As anyone knows who has read Alan Turing's paper describing the Turing Machine (On Computable Numbers, With an Application to the Entscheidungsproblem), the syntax he uses is vastly different from that of modern languages (and closer to the densely symbolic mathematical writing of the time). This is not very surprising, since he wrote the paper about a decade before the first working electronic computer was finished and several decades before the first compiler was written. More interestingly, though, is the fact that the paradigm Turing uses seems pretty foreign as well. I would expect it to be procedural, but in fact it's what I would call "state-based": he describes a finite set of possible states in which the machine might find itself, and, given a particular state and an input value, he describes what actions the machine should take. In essence, then, the Turing machine is a finite state machine that has access to an infinite strip of rewritable memory locations. Since Turing proves that this machine is functionally equivalent to any other sufficiently powerful mechanical computational device, we can see that his state-based programming language can implement all the algorithms that other languages can implement.

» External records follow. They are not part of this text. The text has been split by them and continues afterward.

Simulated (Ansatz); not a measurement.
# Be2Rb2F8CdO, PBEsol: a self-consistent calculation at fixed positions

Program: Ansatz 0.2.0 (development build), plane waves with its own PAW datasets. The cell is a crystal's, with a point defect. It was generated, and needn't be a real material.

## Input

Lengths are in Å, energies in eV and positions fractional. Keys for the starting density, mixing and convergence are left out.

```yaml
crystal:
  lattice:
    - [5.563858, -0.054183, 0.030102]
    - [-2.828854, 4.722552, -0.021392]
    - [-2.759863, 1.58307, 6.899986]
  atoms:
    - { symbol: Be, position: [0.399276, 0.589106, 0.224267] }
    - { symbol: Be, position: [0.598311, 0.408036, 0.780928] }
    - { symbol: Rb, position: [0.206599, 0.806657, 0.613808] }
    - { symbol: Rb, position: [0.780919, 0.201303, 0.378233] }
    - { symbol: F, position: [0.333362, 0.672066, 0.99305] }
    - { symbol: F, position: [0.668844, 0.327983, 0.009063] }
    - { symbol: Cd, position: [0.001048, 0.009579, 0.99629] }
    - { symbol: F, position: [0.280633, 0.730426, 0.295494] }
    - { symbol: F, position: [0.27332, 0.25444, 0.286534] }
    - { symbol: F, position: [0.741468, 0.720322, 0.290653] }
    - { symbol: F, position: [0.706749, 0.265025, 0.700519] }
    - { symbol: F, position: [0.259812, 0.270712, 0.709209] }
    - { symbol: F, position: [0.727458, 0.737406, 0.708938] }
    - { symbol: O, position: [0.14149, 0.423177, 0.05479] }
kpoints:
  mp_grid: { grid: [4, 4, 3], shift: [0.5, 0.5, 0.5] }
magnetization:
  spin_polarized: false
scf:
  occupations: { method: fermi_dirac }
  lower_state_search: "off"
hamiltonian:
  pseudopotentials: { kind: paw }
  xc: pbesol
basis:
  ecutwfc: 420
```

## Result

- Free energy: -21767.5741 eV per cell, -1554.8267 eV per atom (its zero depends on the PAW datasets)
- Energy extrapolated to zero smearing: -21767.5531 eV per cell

As far as I know, however, there is no modern programming language that actually uses this paradigm. I suppose this is probably because it's a bit of a pain to wrap one's head around, and because it doesn't provide a very natural way of thinking about most algorithms, but I'd still be surprised if no one has at least tried something like this. And there may be some applications for which such a language would work extremely well. For instance, a processor can be represented quite directly as Turing's "universal" machine, which takes as input a coded representation of another machine and then performs the work that machine would perform; so might it be possible to design new processors by "compiling" something akin to Turing's language into a circuit layout for an FPGA? (True, the compiler might not come up with the optimal layout, and this approach might be too abstract to fully characterize the details of chip design, but this is just an example of something I think might work.)
So, my question is: does anyone know of any modern programming languages based on the original Turing machine language, or any languages that use a paradigm akin to this "state-based" paradigm?